Dukes v. Wal-Mart: Possible Recusal of Scalia Adds Wrinkle to Supreme Court as Oral Argument Takes Place
Justice Antonin Scalia sat on the bench during this week’s oral argument in Dukes v. Wal-Mart, despite calls for him to recuse himself from the case owing to his son, Eugene Scalia, being a partner with Gibson Dunn & Crutcher LLP, which represents Wal-Mart in the appeal. Among those seated in the gallery watching the proceedings: Eugene Scalia.
Justice Scalia’s disqualification would be unusual, as Supreme Court Justices typically do not recuse themselves from cases involving a family member’s law firm. However, Scalia was one of seven justices who in 1993 signed a policy that said they would not withdraw from a case unless there was some “special factor,” such as a relative’s status as lead counsel.

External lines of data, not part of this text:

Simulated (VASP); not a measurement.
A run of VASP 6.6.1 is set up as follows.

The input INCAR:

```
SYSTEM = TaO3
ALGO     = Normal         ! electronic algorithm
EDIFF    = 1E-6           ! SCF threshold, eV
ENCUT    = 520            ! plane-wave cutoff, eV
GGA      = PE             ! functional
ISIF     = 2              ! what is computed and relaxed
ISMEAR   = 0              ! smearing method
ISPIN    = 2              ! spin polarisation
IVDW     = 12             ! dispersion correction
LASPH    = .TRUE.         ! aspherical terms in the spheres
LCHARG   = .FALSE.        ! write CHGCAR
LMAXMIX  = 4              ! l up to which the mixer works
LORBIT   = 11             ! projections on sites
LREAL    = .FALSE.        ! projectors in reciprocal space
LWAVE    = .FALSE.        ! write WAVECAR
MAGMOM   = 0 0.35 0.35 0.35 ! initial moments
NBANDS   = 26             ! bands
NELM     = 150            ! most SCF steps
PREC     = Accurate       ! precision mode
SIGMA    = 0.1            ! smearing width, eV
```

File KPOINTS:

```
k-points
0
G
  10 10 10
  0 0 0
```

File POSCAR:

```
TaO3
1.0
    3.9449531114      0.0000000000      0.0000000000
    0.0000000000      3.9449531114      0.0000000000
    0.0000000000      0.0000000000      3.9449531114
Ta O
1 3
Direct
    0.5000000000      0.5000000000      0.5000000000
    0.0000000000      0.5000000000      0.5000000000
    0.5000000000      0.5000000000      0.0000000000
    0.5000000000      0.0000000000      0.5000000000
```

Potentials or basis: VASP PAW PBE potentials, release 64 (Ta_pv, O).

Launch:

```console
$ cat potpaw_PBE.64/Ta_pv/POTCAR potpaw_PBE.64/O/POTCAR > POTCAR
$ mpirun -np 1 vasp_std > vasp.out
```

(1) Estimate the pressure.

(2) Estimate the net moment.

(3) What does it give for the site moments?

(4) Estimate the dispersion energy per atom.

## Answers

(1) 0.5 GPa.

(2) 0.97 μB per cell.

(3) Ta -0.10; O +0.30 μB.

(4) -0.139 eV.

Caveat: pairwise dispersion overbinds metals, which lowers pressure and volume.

While Eugene Scalia is not active in litigating the Dukes appeal, he does chair Gibson Dunn’s Labor and Employment practice group, which is at least conceptually connected to the case, because the plaintiffs allege workplace discrimination. As a practical matter, though, it is Theodore Bourtos’ appellate group that is principally in charge of the day-to-day Dukes case management.
Those calling for Justice Scalia’s recusal (including Wal-Mart Watch, a union-funded advocacy group) contend that Eugene Scalia stands to benefit financially should his partnership profits increase as a result of the firm’s success in its Wal-Mart representation. In response, Gibson has implemented a procedure to exclude revenues from the Wal-Mart representation from Eugene Scalia’s partnership distribution, effectively an accounting take on the “ethical wall” by which firms isolate an attorney from specified information or matters.
Court watchers speculate that Justice Scalia will likely vote to reverse the Ninth Circuit’s ruling that affirmed the trial court’s discretion in certifying the class of approximately 1.5 million current and former Wal-Mart employees.